I swore up and down that I’d never do it. But then I did it.
During a recent trip to Oklahoma where I was pursuing whitetails with a muzzleloader, I whipped out my smartphone and answered a text. There was shame as my focus shifted from the words I was typing to my reflection in the screen. I hit “send,” slid the phone in my pocket and peered through the windows in the ground blind once more in hopes of spotting a shooter buck on the food plot.
When my pocket buzzed, I grabbed my phone again and repeated the deed. And then again. When “prime time” rolled around and I retired my phone in the confines of my dark pocket for the duration of the hunt, I’d tallied more than 30 texts. I watched the buck-less food plot intently for the final hour of daylight.

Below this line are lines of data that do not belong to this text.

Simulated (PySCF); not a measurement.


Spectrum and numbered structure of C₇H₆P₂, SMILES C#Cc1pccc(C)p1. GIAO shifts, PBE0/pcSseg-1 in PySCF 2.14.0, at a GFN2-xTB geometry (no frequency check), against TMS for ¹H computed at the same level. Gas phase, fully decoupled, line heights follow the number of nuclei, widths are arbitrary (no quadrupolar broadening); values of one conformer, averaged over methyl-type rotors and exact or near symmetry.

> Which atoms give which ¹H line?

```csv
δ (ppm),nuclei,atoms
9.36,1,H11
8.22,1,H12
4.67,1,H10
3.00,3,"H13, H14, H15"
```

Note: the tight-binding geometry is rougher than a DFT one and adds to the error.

As a lay in my cot that night, I thought long and hard about the seemingly simple deed of blurring the line I’d personally set defining the boundaries between hunting and communication-driven electronics. Was this a road I was comfortable continuing down?
Mind you, I wasn’t checking work e-mails and I wasn’t paying bills; I had no cell service at camp for after-hours check-ins with home. I was touching base with my wife. I caught up on what new words my oldest daughter, Mya, had started saying in my absence. And I learned that Joey, my youngest, had started rolling from her stomach to her back, all while I was on the road.
Was I—and am I still—uneasy about using my phone while in the field, potentially disturbing the serenity that is, at least in part, a reason I hunt? Absolutely.
Will I do the same thing again while trying to maintain a family through the rush of endless hours on the road during the fall hunting seasons? Without question.
Keep your nose to the wind. (Oh, and by the way … I missed a “gimme” 75-yard shot at a decent buck that would’ve made a good TV kill. I’m still trying to figure out what in the world happened with that one.)